In a paper debt-based economy, wealth generation is concentrated in the hands of a select few—namely, those who create the money, like central banks and primary dealers, and those who own substantial assets and understand how to leverage them. This dynamic benefits the wealthy, who can exploit inflation and the easy access to credit to accumulate more wealth, while the majority are left behind as the system makes it increasingly difficult for newcomers to enter the game.
The Real Estate Game: Turning Liabilities into Assets
At the core of a paper money system, the conventional understanding of assets becomes distorted. In today’s economy, owning a home is often considered an asset. However, if you’re living in the house, it is more of an expense. Homes require maintenance and, over time, can lose value without continued investment. In a debt-based economy, this perception changes.

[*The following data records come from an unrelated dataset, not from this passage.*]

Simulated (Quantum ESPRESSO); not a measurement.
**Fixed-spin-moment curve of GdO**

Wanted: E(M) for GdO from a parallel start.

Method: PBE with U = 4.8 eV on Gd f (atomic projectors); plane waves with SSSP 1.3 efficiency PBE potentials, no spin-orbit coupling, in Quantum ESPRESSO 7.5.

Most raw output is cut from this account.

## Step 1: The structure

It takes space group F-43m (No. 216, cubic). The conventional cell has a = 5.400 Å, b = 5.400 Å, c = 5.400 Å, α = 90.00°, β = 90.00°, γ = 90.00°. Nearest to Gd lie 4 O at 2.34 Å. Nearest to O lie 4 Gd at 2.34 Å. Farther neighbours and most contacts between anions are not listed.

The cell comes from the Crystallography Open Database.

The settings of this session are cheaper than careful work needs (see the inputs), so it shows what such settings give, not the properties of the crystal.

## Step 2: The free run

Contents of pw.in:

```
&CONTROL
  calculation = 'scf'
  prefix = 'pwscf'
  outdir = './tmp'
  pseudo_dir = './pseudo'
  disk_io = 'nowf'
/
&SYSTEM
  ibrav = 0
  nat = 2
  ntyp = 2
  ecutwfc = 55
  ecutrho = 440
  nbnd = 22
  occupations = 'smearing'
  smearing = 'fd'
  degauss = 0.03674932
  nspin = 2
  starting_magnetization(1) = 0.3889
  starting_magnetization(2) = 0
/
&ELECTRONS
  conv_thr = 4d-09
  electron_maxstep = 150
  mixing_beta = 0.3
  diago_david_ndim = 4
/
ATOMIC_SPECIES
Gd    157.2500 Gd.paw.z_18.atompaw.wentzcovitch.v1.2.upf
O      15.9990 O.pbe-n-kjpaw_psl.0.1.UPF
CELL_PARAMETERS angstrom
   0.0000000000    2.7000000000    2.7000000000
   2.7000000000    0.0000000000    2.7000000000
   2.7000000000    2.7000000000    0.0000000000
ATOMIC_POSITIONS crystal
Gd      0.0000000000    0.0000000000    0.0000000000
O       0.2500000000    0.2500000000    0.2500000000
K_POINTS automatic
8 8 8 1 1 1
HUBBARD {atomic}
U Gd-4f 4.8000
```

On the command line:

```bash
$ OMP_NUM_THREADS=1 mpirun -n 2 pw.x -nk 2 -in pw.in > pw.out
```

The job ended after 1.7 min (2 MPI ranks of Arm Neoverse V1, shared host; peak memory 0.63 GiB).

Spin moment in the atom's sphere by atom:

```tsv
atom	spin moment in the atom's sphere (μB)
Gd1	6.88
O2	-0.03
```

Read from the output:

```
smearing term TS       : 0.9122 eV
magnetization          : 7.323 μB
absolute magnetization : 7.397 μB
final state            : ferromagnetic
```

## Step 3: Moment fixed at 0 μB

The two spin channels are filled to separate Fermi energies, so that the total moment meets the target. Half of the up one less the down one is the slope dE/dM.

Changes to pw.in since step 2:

There are two ways a house can be considered an asset in a system fueled by paper money. The first is through appreciation in its nominal value. As the money supply expands, the price of real estate increases, often driven by speculative investments. For instance, if you purchased a house for $1,000,000 in 1971 and its price rose to $5,000,000 over ten years, you now own an asset that has appreciated significantly.
However, this increase in price is not due to any intrinsic improvement in the property itself. Rather, it reflects the inflationary pressures on the currency. When this happens, owners can take advantage of the inflated value by refinancing their homes, borrowing against the newly appreciated equity. In this case, a homeowner might refinance a $1,000,000 mortgage to take out $4,000,000, benefitting from more favorable loan terms. Nominally, this looks like wealth, but in real terms, it’s a result of the currency losing value over time.
The second way to turn a house into an asset is by renting it out. If rental income exceeds the mortgage payments and expenses associated with the property, the homeowner creates positive cash flow. This cash flow can then be reinvested into more properties, leveraging the debt system to build a portfolio of income-producing assets.
Leverage: Borrowing Without Limits
What truly fuels this wealth accumulation is the ability to leverage debt. In a paper money system, borrowing doesn’t require using your own money. Instead, you’re using someone else’s money, with banks facilitating the transactions. Banks profit from the fees generated by loans and by packaging these loans into securitized products, such as mortgage-backed securities, which are sold to investors.
Through this process, individuals can borrow against the growing equity in their properties without needing to use their own capital. As long as the properties continue to generate positive cash flow, they can keep acquiring more assets. Inflation, which erodes the currency’s purchasing power, continues to drive up the nominal value of real estate, making it easier to acquire more property without worrying about rising costs.
The Rising Wealth Divide: Inflation and Exclusion
This system creates a growing wealth divide. Those who already own assets can benefit from inflation and leverage, accumulating more wealth over time. However, for those just starting out, purchasing assets becomes increasingly difficult as wages fail to keep up with inflation. The cost of acquiring real estate or other valuable assets rises beyond the reach of many, leaving them unable to participate in the system.
Over time, this increasing concentration of wealth leads to significant societal challenges. As the bottom 99% struggle to accumulate enough capital to enter the game, purchasing power diminishes, and the economy faces systemic instability. Eventually, the widening gap between the wealthy and the rest of society may give rise to political ideologies such as fascism or communism, as these movements often emerge in response to extreme wealth inequality.
Public-Private Partnerships and the Rise of Fascism
In today’s economy, we see a growing trend of “public-private partnerships,” a euphemism for the kind of monopolistic capitalism that can be described as fascism. Fascism, by definition, refers to a political and economic system where the government and corporations work together as a unified entity, consolidating power in the hands of a few. This form of “Monopoly Capitalism” emerges in economies based on paper money, where inflation constantly erodes the value of currency, benefiting those who can leverage debt to their advantage.
A System Designed for the Few
In a paper money system, wealth creation is concentrated among those who already have assets and access to credit. By leveraging inflation, debt, and credit, the wealthy can continuously amass more assets without ever having to use their own money. Meanwhile, those who are not already in the game are increasingly excluded, unable to accumulate wealth or participate in the system. This dynamic leads to an ever-growing wealth gap, which can eventually fuel political ideologies that seek to address the extreme inequality. The sad truth of this system is that paper money capitalism benefits only those who can borrow, while the majority struggle to make ends meet.